After an uneventful cross-country flight, the Cessna 172 landed smoothly on the runway at the airport in Sun River, Oregon, and started to veer left.
The pilot added right rudder, but despite his actions the airplane continued to veer left.
He aborted the landing by applying full engine power, while continuing to apply the right rudder, but the airplane hit a snowbank on the left side of the runway and nosed over. It sustained substantial damage to the wings and vertical stabilizer.
The pilot told investigators the runway was coated in icy patches.
He added there were no mechanical malfunctions or failures with the airplane that would have precluded normal operation.
Probable Cause: The pilot’s failure to maintain directional control during the landing roll on a runway with icy patches, which resulted in impact with a snowbank and a subsequent nose-over.
To download the final report. Click here. This will trigger a PDF download to your device.
This January 2020 accident report is provided by the National Transportation Safety Board. Published as an educational tool, it is intended to help pilots learn from the misfortunes of others.
A few decades ago I landed a fairly new BEECH Musketer on a patchy ice covered runway at KSPI.
No problem until a dry section.
The brakes had locked up in flight. The plane suddenly turned 60°
Full power and rudder recovered.
Ttaxied to FBO where it was seen 5 of six plies were gone in flat spot.
An AD was issued soon afterward about parking brake engaging in flight.
I find this troubling, after reading the report to the NTSB: “The pilot’s failure to maintain directional control during the landing roll on a runway with icy patches, which resulted in impact with a snowbank and a subsequent nose-over.”

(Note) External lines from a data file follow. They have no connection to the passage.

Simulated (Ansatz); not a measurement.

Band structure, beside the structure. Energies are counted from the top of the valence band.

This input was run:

Unless I missed something, there were no NOTAMs about runway conditions (IFR flight). Nothing said about ice contamination. Automated wx reporting did not have an additional notice.
So, with a slight offset to the runway, the wind could blow you sideways, and you may not have enough rudder authority to correct for it. Therefore, you don’t have differential braking ability either. Now the single engine Cessnas I’ve flown have a nose wheel shimmy problem from time to time. So this does not tell me that the bungie broke (had it happen on a C77R on DRY pavement, and that took brakes to lockup to get it to steer right).
So we don’t know if that is what happened with this aircraft. And NTSB did not go on site.
So, had this been at DFW on a taxi-way, the NTSB findings would be different (actually happened). But this is a GA pilot without a union back him. So rubber stamp pilot error.